As of midday trading on Thursday, the Dow Jones Industrial Average is green to the tune of just over 1%, as Walmart and Cisco both outperformed analyst expectations. Meanwhile, the S&P 500 gained roughly 1.2% while the Nasdaq Composite climbed the most at nearly 1.4%. Both the S&P 500 and Nasdaq are currently positive on the week now.
Walmart shares rose 3.5% after the retail giant posted first-quarter earnings which beat analyst expectations. For the first quarter, Walmart delivered adjusted earnings per share of $1.13, outpacing Wall Street analysts’ expectations of $1.02. Revenue for the quarter came in at $123.9 billion, in contrast to estimates of $124.94 billion. The closely followed comp sales number came in at 3.4%, marking the best first quarter in 9 years, Walmart noted.
“We’re continuing our transformation to become more of a digital enterprise,” Walmart CEO Doug McMillon said Thursday in a statement, according to CNBC.
Sam’s Club, the American chain of membership-only retail warehouse clubs owned and operated by Walmart, also showed a mild uptick in sales as well. But that increased performance was tempered by lower tobacco sales, according to the retailer.
“We are pleased with the progress and members are responding favorably, but there’s more work to do,” CFO Brett Biggs said about Sam’s Club.
Cisco Systems also reported better-than-expected quarterly earnings, sending its stock up 5.4%. The company also issued stronger-than-forecast revenue guidance, according to CNBC.
Late Wednesday, Cisco reported fiscal third-quarter net income of $3.04 billion, or 69 cents a share, compared with a $2.69 billion, or 56 cents a share, in the past year time frame. Adjusted earnings were 78 cents a share.
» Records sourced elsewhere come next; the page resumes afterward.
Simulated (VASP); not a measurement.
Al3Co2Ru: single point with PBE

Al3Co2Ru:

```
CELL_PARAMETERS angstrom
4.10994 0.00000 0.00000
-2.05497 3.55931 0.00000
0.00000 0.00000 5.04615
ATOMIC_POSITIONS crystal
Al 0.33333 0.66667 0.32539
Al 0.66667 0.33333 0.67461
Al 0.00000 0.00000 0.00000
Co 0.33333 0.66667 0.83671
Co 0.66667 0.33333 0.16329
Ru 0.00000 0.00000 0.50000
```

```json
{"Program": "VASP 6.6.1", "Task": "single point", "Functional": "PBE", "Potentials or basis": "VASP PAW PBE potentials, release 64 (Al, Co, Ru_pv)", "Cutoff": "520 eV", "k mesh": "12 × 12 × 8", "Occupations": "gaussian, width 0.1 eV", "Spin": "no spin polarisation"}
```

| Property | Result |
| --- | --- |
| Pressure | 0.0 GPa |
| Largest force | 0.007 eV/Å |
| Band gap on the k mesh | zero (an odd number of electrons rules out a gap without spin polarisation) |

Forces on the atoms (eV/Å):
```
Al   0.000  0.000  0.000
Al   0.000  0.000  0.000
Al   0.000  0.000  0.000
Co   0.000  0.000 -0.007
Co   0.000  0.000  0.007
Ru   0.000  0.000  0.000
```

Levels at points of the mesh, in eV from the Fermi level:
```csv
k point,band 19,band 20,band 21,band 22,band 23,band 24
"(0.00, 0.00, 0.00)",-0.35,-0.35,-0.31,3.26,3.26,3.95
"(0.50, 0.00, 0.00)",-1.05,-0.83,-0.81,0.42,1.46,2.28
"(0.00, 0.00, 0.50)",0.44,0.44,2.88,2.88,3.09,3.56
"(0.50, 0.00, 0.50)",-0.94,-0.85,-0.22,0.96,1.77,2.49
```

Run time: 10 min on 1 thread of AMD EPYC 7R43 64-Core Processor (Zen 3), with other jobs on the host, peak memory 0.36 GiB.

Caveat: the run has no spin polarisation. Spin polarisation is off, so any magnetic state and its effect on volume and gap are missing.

On top of positive earnings news, in the ongoing trade spat with China, President Donald Trump declared a national emergency over threats against American technology on Wednesday. This move is expected to be followed by a restriction on U.S. firms doing business with Huawei, a Chinese telecommunications company.
“The recent flare-up in U.S./China trade tensions is a near-term negative for equities,” said Salvatore Ruscitti, equity strategist at MRB Partners, in a note. But “assuming the U.S. and China eventually reach a trade deal within the next few months, the weakness in equities should be temporary, and stock prices should move higher on a 6-12 month horizon.”